Samuel Davidson Professor Emeritus of Old Testament Studies


After studying in London, New York and Oxford I was appointed Lecturer in Old Testament Studies at King’s in 1964. I remained at King’s throughout my career, and at the time of my retirement in 2001 I was Head of the School of Humanities. I held a British Academy Research Readership from 1986 to 1988, and in 1995 I gave the Schweich Lectures of the British Academy on the topic ‘Translating the Bible: The Ethiopic Version of the Old Testament’. i was elected a Fellow of the British Academy in 1989.
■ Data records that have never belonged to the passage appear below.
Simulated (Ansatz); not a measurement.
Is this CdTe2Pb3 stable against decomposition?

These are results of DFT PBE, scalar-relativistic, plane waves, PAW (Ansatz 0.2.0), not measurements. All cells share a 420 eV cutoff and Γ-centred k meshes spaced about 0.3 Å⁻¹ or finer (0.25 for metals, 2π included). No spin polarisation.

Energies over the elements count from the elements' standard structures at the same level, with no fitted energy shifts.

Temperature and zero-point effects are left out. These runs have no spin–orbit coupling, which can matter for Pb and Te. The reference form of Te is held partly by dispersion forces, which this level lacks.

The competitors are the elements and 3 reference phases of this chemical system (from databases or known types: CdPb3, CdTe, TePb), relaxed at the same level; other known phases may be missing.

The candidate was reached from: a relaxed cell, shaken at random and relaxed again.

Research interests and PhD supervision

  • Ethiopic Bible
  • Second Temple Judaism
  • Dead Sea Scrolls

My research has been focussed on two main fields of study, the literature of the Second Temple period and the Ethiopic Bible. My interest in the the writings of the Second Temple period led me to publish a number of studies on the Ethiopic Book of Enoch, and on related writings in the Apocrypha and Pseudepigrapha and in the Dead Sea Scrolls, as well as an edition of the Ethiopic Book of Enoch. But my concern with the Ethiopic text of Enoch led to a more general interest in the Ethiopic Bible, which has been the primary focus of my research in recent years. 

Selected publications

  • The Ethiopic Book of Enoch. A New Edition in the light of the Aramaic Dead Sea Fragments (2 vols.), 1978.
  • Translating the Bible. The Ethiopic Version of the Old Testament, 1999.
  • The Septuagint and Messianism, 2006. [Contributor and Editor]
  • Essays on the Book of Enoch and other early Jewish Texts and Traditions, 2009.
  • The Ethiopic Text of the Book of Ezekiel: A Critical Edition, 2015.